From: Like Xu <likexu@tencent.com>

Depending on whether intr should be triggered or not, KVM registers
two different event overflow callbacks in the perf_event context.

The code skeleton of these two functions is very similar, so
the pmc->intr can be stored into pmc from pmc_reprogram_counter()
which provides smaller instructions footprint against the
u-architecture branch predictor.

The __kvm_perf_overflow() can be called in non-nmi contexts
and a flag is needed to distinguish the caller context and thus
avoid a check on kvm_is_in_guest(), otherwise we might get
warnings from suspicious RCU or check_preemption_disabled().
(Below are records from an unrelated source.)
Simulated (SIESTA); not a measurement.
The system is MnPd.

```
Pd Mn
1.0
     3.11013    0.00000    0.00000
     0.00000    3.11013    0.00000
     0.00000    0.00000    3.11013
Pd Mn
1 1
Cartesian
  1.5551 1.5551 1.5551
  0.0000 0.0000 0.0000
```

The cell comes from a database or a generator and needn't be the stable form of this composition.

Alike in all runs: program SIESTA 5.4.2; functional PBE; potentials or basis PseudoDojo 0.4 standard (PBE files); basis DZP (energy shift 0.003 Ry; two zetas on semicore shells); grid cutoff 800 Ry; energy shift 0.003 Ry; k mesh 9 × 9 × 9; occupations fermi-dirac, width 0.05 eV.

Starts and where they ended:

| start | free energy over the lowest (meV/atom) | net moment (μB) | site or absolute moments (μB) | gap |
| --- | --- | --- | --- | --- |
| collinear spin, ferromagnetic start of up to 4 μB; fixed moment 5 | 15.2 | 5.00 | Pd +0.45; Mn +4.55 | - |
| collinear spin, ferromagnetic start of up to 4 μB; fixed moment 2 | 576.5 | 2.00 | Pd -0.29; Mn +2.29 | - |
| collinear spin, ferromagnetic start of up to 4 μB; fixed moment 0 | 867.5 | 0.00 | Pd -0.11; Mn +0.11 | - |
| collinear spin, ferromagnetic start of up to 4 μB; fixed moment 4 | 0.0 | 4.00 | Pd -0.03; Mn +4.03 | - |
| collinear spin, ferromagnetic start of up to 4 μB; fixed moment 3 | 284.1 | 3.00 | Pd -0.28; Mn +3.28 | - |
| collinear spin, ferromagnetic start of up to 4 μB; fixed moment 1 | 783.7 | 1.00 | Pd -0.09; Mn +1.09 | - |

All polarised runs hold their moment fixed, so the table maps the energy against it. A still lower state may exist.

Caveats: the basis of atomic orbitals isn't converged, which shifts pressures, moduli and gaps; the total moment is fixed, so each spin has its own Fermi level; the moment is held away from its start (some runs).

Suggested-by: Paolo Bonzini <pbonzini@redhat.com>
Signed-off-by: Like Xu <likexu@tencent.com>
---
 arch/x86/include/asm/kvm_host.h |  1 +
 arch/x86/kvm/pmu.c              | 58 ++++++++++++++++-----------------
 2 files changed, 29 insertions(+), 30 deletions(-)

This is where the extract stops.